Road Trip For Great Barbecue!
By Burt Carey
Barbecue is such a personal thing. Choosing between mouth-watering pork ribs and a slow-cooked brisket could send a Q-aficionado into convulsions. And since there’s no shortage of those self-proclaimed barbecue experts who want to put their own stamp on a Top 10 or Top 25 list, we’ll just suggest a road trip right through the heart of the United States to try out some great restaurants where you can get your smoke on.
Joe’s Kansas City Bar-B-Que, Kansas City, Kansas
Here’s your first stop for charred brisket trimmings. That’s Kansas speak for whatever those fellas from Oklahoma brought to Kansas City in 1996 issure worth a visit any one of the three Joe’s Kansas City Bar-B-Que restaurants. I’m partial to the original location, a former gas station at the corner of 47th and Mission Street.
It used to be called Oklahoma Joe’s, but it still serves the Z-Man sandwich: brisket, provolone cheese and two onion rings on a Kaiser roll. World traveler and television host Anthony Bourdain said Joe’s made his list of “13 Places to Eat Before You Die.”
Don’t be put off if there’s a line of people waiting to eat here. It’s worth the wait. The sandwiches and ribs are top of the list.
Can’t wait til you get there? Look them up online here.
Franklin Barbecue, Austin, Texas
You’re likely to find a line forming by sunrise at Franklin Barbecue in Austin, Texas. That’s just the way it is for folks who can’t get enough of that Franklin brisket that’s been cooked low and slow for 18 hours. Tender never tasted so good! It’s best to get in line long before noon. They often sell out.

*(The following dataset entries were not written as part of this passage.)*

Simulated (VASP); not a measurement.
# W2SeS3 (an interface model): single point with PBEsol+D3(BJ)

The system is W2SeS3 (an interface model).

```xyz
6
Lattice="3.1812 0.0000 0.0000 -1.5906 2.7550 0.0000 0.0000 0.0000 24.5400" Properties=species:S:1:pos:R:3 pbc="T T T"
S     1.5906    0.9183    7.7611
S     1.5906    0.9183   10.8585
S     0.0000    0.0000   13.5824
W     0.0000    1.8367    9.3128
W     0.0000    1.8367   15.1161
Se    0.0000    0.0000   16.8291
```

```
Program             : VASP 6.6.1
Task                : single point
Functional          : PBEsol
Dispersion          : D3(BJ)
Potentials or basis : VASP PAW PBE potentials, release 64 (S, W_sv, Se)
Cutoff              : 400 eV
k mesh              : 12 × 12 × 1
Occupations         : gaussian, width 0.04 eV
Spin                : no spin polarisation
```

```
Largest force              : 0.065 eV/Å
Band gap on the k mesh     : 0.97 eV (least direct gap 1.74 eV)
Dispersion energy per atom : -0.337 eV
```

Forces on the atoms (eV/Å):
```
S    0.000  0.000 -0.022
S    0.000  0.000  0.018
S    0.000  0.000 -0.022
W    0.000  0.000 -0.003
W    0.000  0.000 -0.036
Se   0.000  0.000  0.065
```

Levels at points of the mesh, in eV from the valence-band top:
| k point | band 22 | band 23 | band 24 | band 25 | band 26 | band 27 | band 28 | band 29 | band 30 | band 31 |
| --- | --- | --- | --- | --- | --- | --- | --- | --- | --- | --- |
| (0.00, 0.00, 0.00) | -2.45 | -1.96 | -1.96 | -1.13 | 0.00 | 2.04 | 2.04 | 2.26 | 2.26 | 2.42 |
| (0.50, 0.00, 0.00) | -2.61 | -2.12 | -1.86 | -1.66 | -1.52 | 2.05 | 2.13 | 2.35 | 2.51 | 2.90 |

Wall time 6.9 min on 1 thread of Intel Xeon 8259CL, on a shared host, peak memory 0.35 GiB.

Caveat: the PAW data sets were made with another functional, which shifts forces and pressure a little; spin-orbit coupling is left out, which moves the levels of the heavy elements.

Franklin Barbecue is open only for lunch and serves ribs, sausage, turkey and sandwiches – try the pulled pork! – along with its famed brisket. Pitmaster Aaron Franklin has won the James Beard Award for best chef in the Southwest.
Want to see what you’ll be getting into? Here’s their website.
Kreuz Market, Lockhart, Texas
While you’re down around Austin, you might as well swing over to Lockhart and make a stop at the Kreuz Market for a bite of brisket or sausage.
Kreuz has been around since 1900, when it originally opened as a meat market. It’s now one of the Hill Country’s top barbecue hot spots. And don’t go asking for a fork or sauce; they don’t have either of those.
What they do have is brisket that melts in your mouth, pork ribs that have been seasoned to perfection with black pepper, and sausage laced with jalapeno cheese.
Just look for the big barn at the edge of town. If you get lost or want to order and have something sent via FedEx, call them at (512) 398-2361, or check them out online here.
Pappy’s Smokehouse, St. Louis, Missouri
Pappy’s isn’t exactly an old institution as far as barbecue restaurants are concerned, but since opening in 2008 it’s earned a reputation for Memphis-style ‘cue.
That means slow-cooking their meat for up to 14 hours over cherry or apple wood. Might I suggest the combo plate topped with one of Pappy’s sauces? Pappy’s Original is good and tangy, the Sweet Baby Jane sauce is, well, sweet, Holly’s Hot Sauce will get your attention, and the Hoodoo sauce is even hotter.